A Lap Around SQL Server 2019 Big Data Cluster: Architecture

Posted by nielsb on Monday, December 21, 2020

This post is the second in series about SQL Server 2019 Big Data Cluster based on a presentation I do: A Lap Around SQL Server 2019 Big Data Cluster.

In the first post A Lap Around SQL Server 2019 Big Data Cluster: Background & Technology we looked at - as the title implies - the background of SQL Server 2019 Big Data Cluster, (BDC), and the technology behind it.

In this post, we look at the architecture and components of a BDC.

Before we dive into the architecture, let’s refresh our memories around what we covered in the previous post.

Recap

We are getting more and more data, and the data comes in all types and sizes. We need a system to be able to manage, integrate, and analyze all this data. That’s where SQL Server comes into the picture.

SQL Server has continuously evolved from its very humble beginnings based on Ashton Tate/Sybase code-base to where it is now:

  • SQL Server in Linux.
  • SQL Server in Containers.
  • SQL Server on Kubernetes.

With all the capabilities now in SQL Server, it is the ideal platform to handle big data.
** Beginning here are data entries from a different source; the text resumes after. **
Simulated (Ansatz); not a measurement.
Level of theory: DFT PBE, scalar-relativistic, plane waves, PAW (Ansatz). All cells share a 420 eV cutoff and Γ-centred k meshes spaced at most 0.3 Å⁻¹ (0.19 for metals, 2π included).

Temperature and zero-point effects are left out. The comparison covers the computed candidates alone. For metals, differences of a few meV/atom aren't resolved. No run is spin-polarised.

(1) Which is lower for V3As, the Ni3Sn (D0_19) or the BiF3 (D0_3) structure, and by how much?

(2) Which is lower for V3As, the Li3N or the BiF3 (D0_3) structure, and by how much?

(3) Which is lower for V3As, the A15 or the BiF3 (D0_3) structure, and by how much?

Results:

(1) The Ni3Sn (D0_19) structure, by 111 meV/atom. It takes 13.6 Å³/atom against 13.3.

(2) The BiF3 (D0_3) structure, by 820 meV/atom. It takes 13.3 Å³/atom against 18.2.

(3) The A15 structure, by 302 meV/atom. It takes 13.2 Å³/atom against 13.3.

The SQL Server itself is not enough to achieve what we want, so in addition to SQL Server a BDC includes quite a few open-source technologies:

  • Apache Spark
  • Hadoop File System (HDFS)
  • Influx DB
  • Graphana
  • Kibana
  • Elasticsearch
  • more …

Oh, and a BDC is not only one SQL server, but quite a few instances. The SQL Server instances are SQL on Linux containers, and the whole BDC are deployed to and runs on Kubernetes (k8s).

We spoke a bit about k8s, and what constitutes a k8s cluster, (nodes, pods, etc.). In the post we tried to illustrate a k8s cluster like so:

Figure 1: Kubernetes

In Figure 1 we see some of the parts of a two-node Kubernetes cluster, with a Master node. Later in this post, we talk some more about the Master node, and the role it plays.

In the post, we briefly mentioned how we deploy a BDC, and we said we have essentially two options:

  • Deploy via Python scripts.
  • Deploy using Azure Data Studio.

We looked at how to manage and monitor a BDC, and we spoke about the tools for managing and monitoring:

  • kubectl - used to manage the Kubernetes cluster the BDC is deployed to.
  • azdata - manage the BDC.

In this post, looking at the architecture, we use the tools above, so ensure you have them installed if you want to follow along.

Architecture

How can we figure out what the architecture looks like? Well, in the A Lap Around SQL Server 2019 Big Data Cluster: Background & Technology post, we discussed k8s pods and how we could get information about the pod by executing some kubectl commands.

So let us go back to the pod we looked at briefly in the last post: master-0, which is the pod containing the SQL Server master instance. We look at that pod to see if we can get some information from it, which will help us in gaining insight into the architecture of a BDC. The code we use looks like so:

1
kubectl get pods master-0 -n sqlbdc-cluster -o JSON

Code Snippet 1: Get Pod Information

In Code Snippet 1 above we see how we use kubectl get pods and we:

  • Send in the name of the pod we are interested in,
  • Indicate the k8s namespace the pod is in.
  • Want the output, -o flag, formatted as JSON.

When we execute the code in Code Snippet 1 we see something like so:

Figure 2: Get Pods

The kubectl get pods master-0 command returns all information about that particular pod, and in Figure 2 we see the first 20 lines or so of the JSON output.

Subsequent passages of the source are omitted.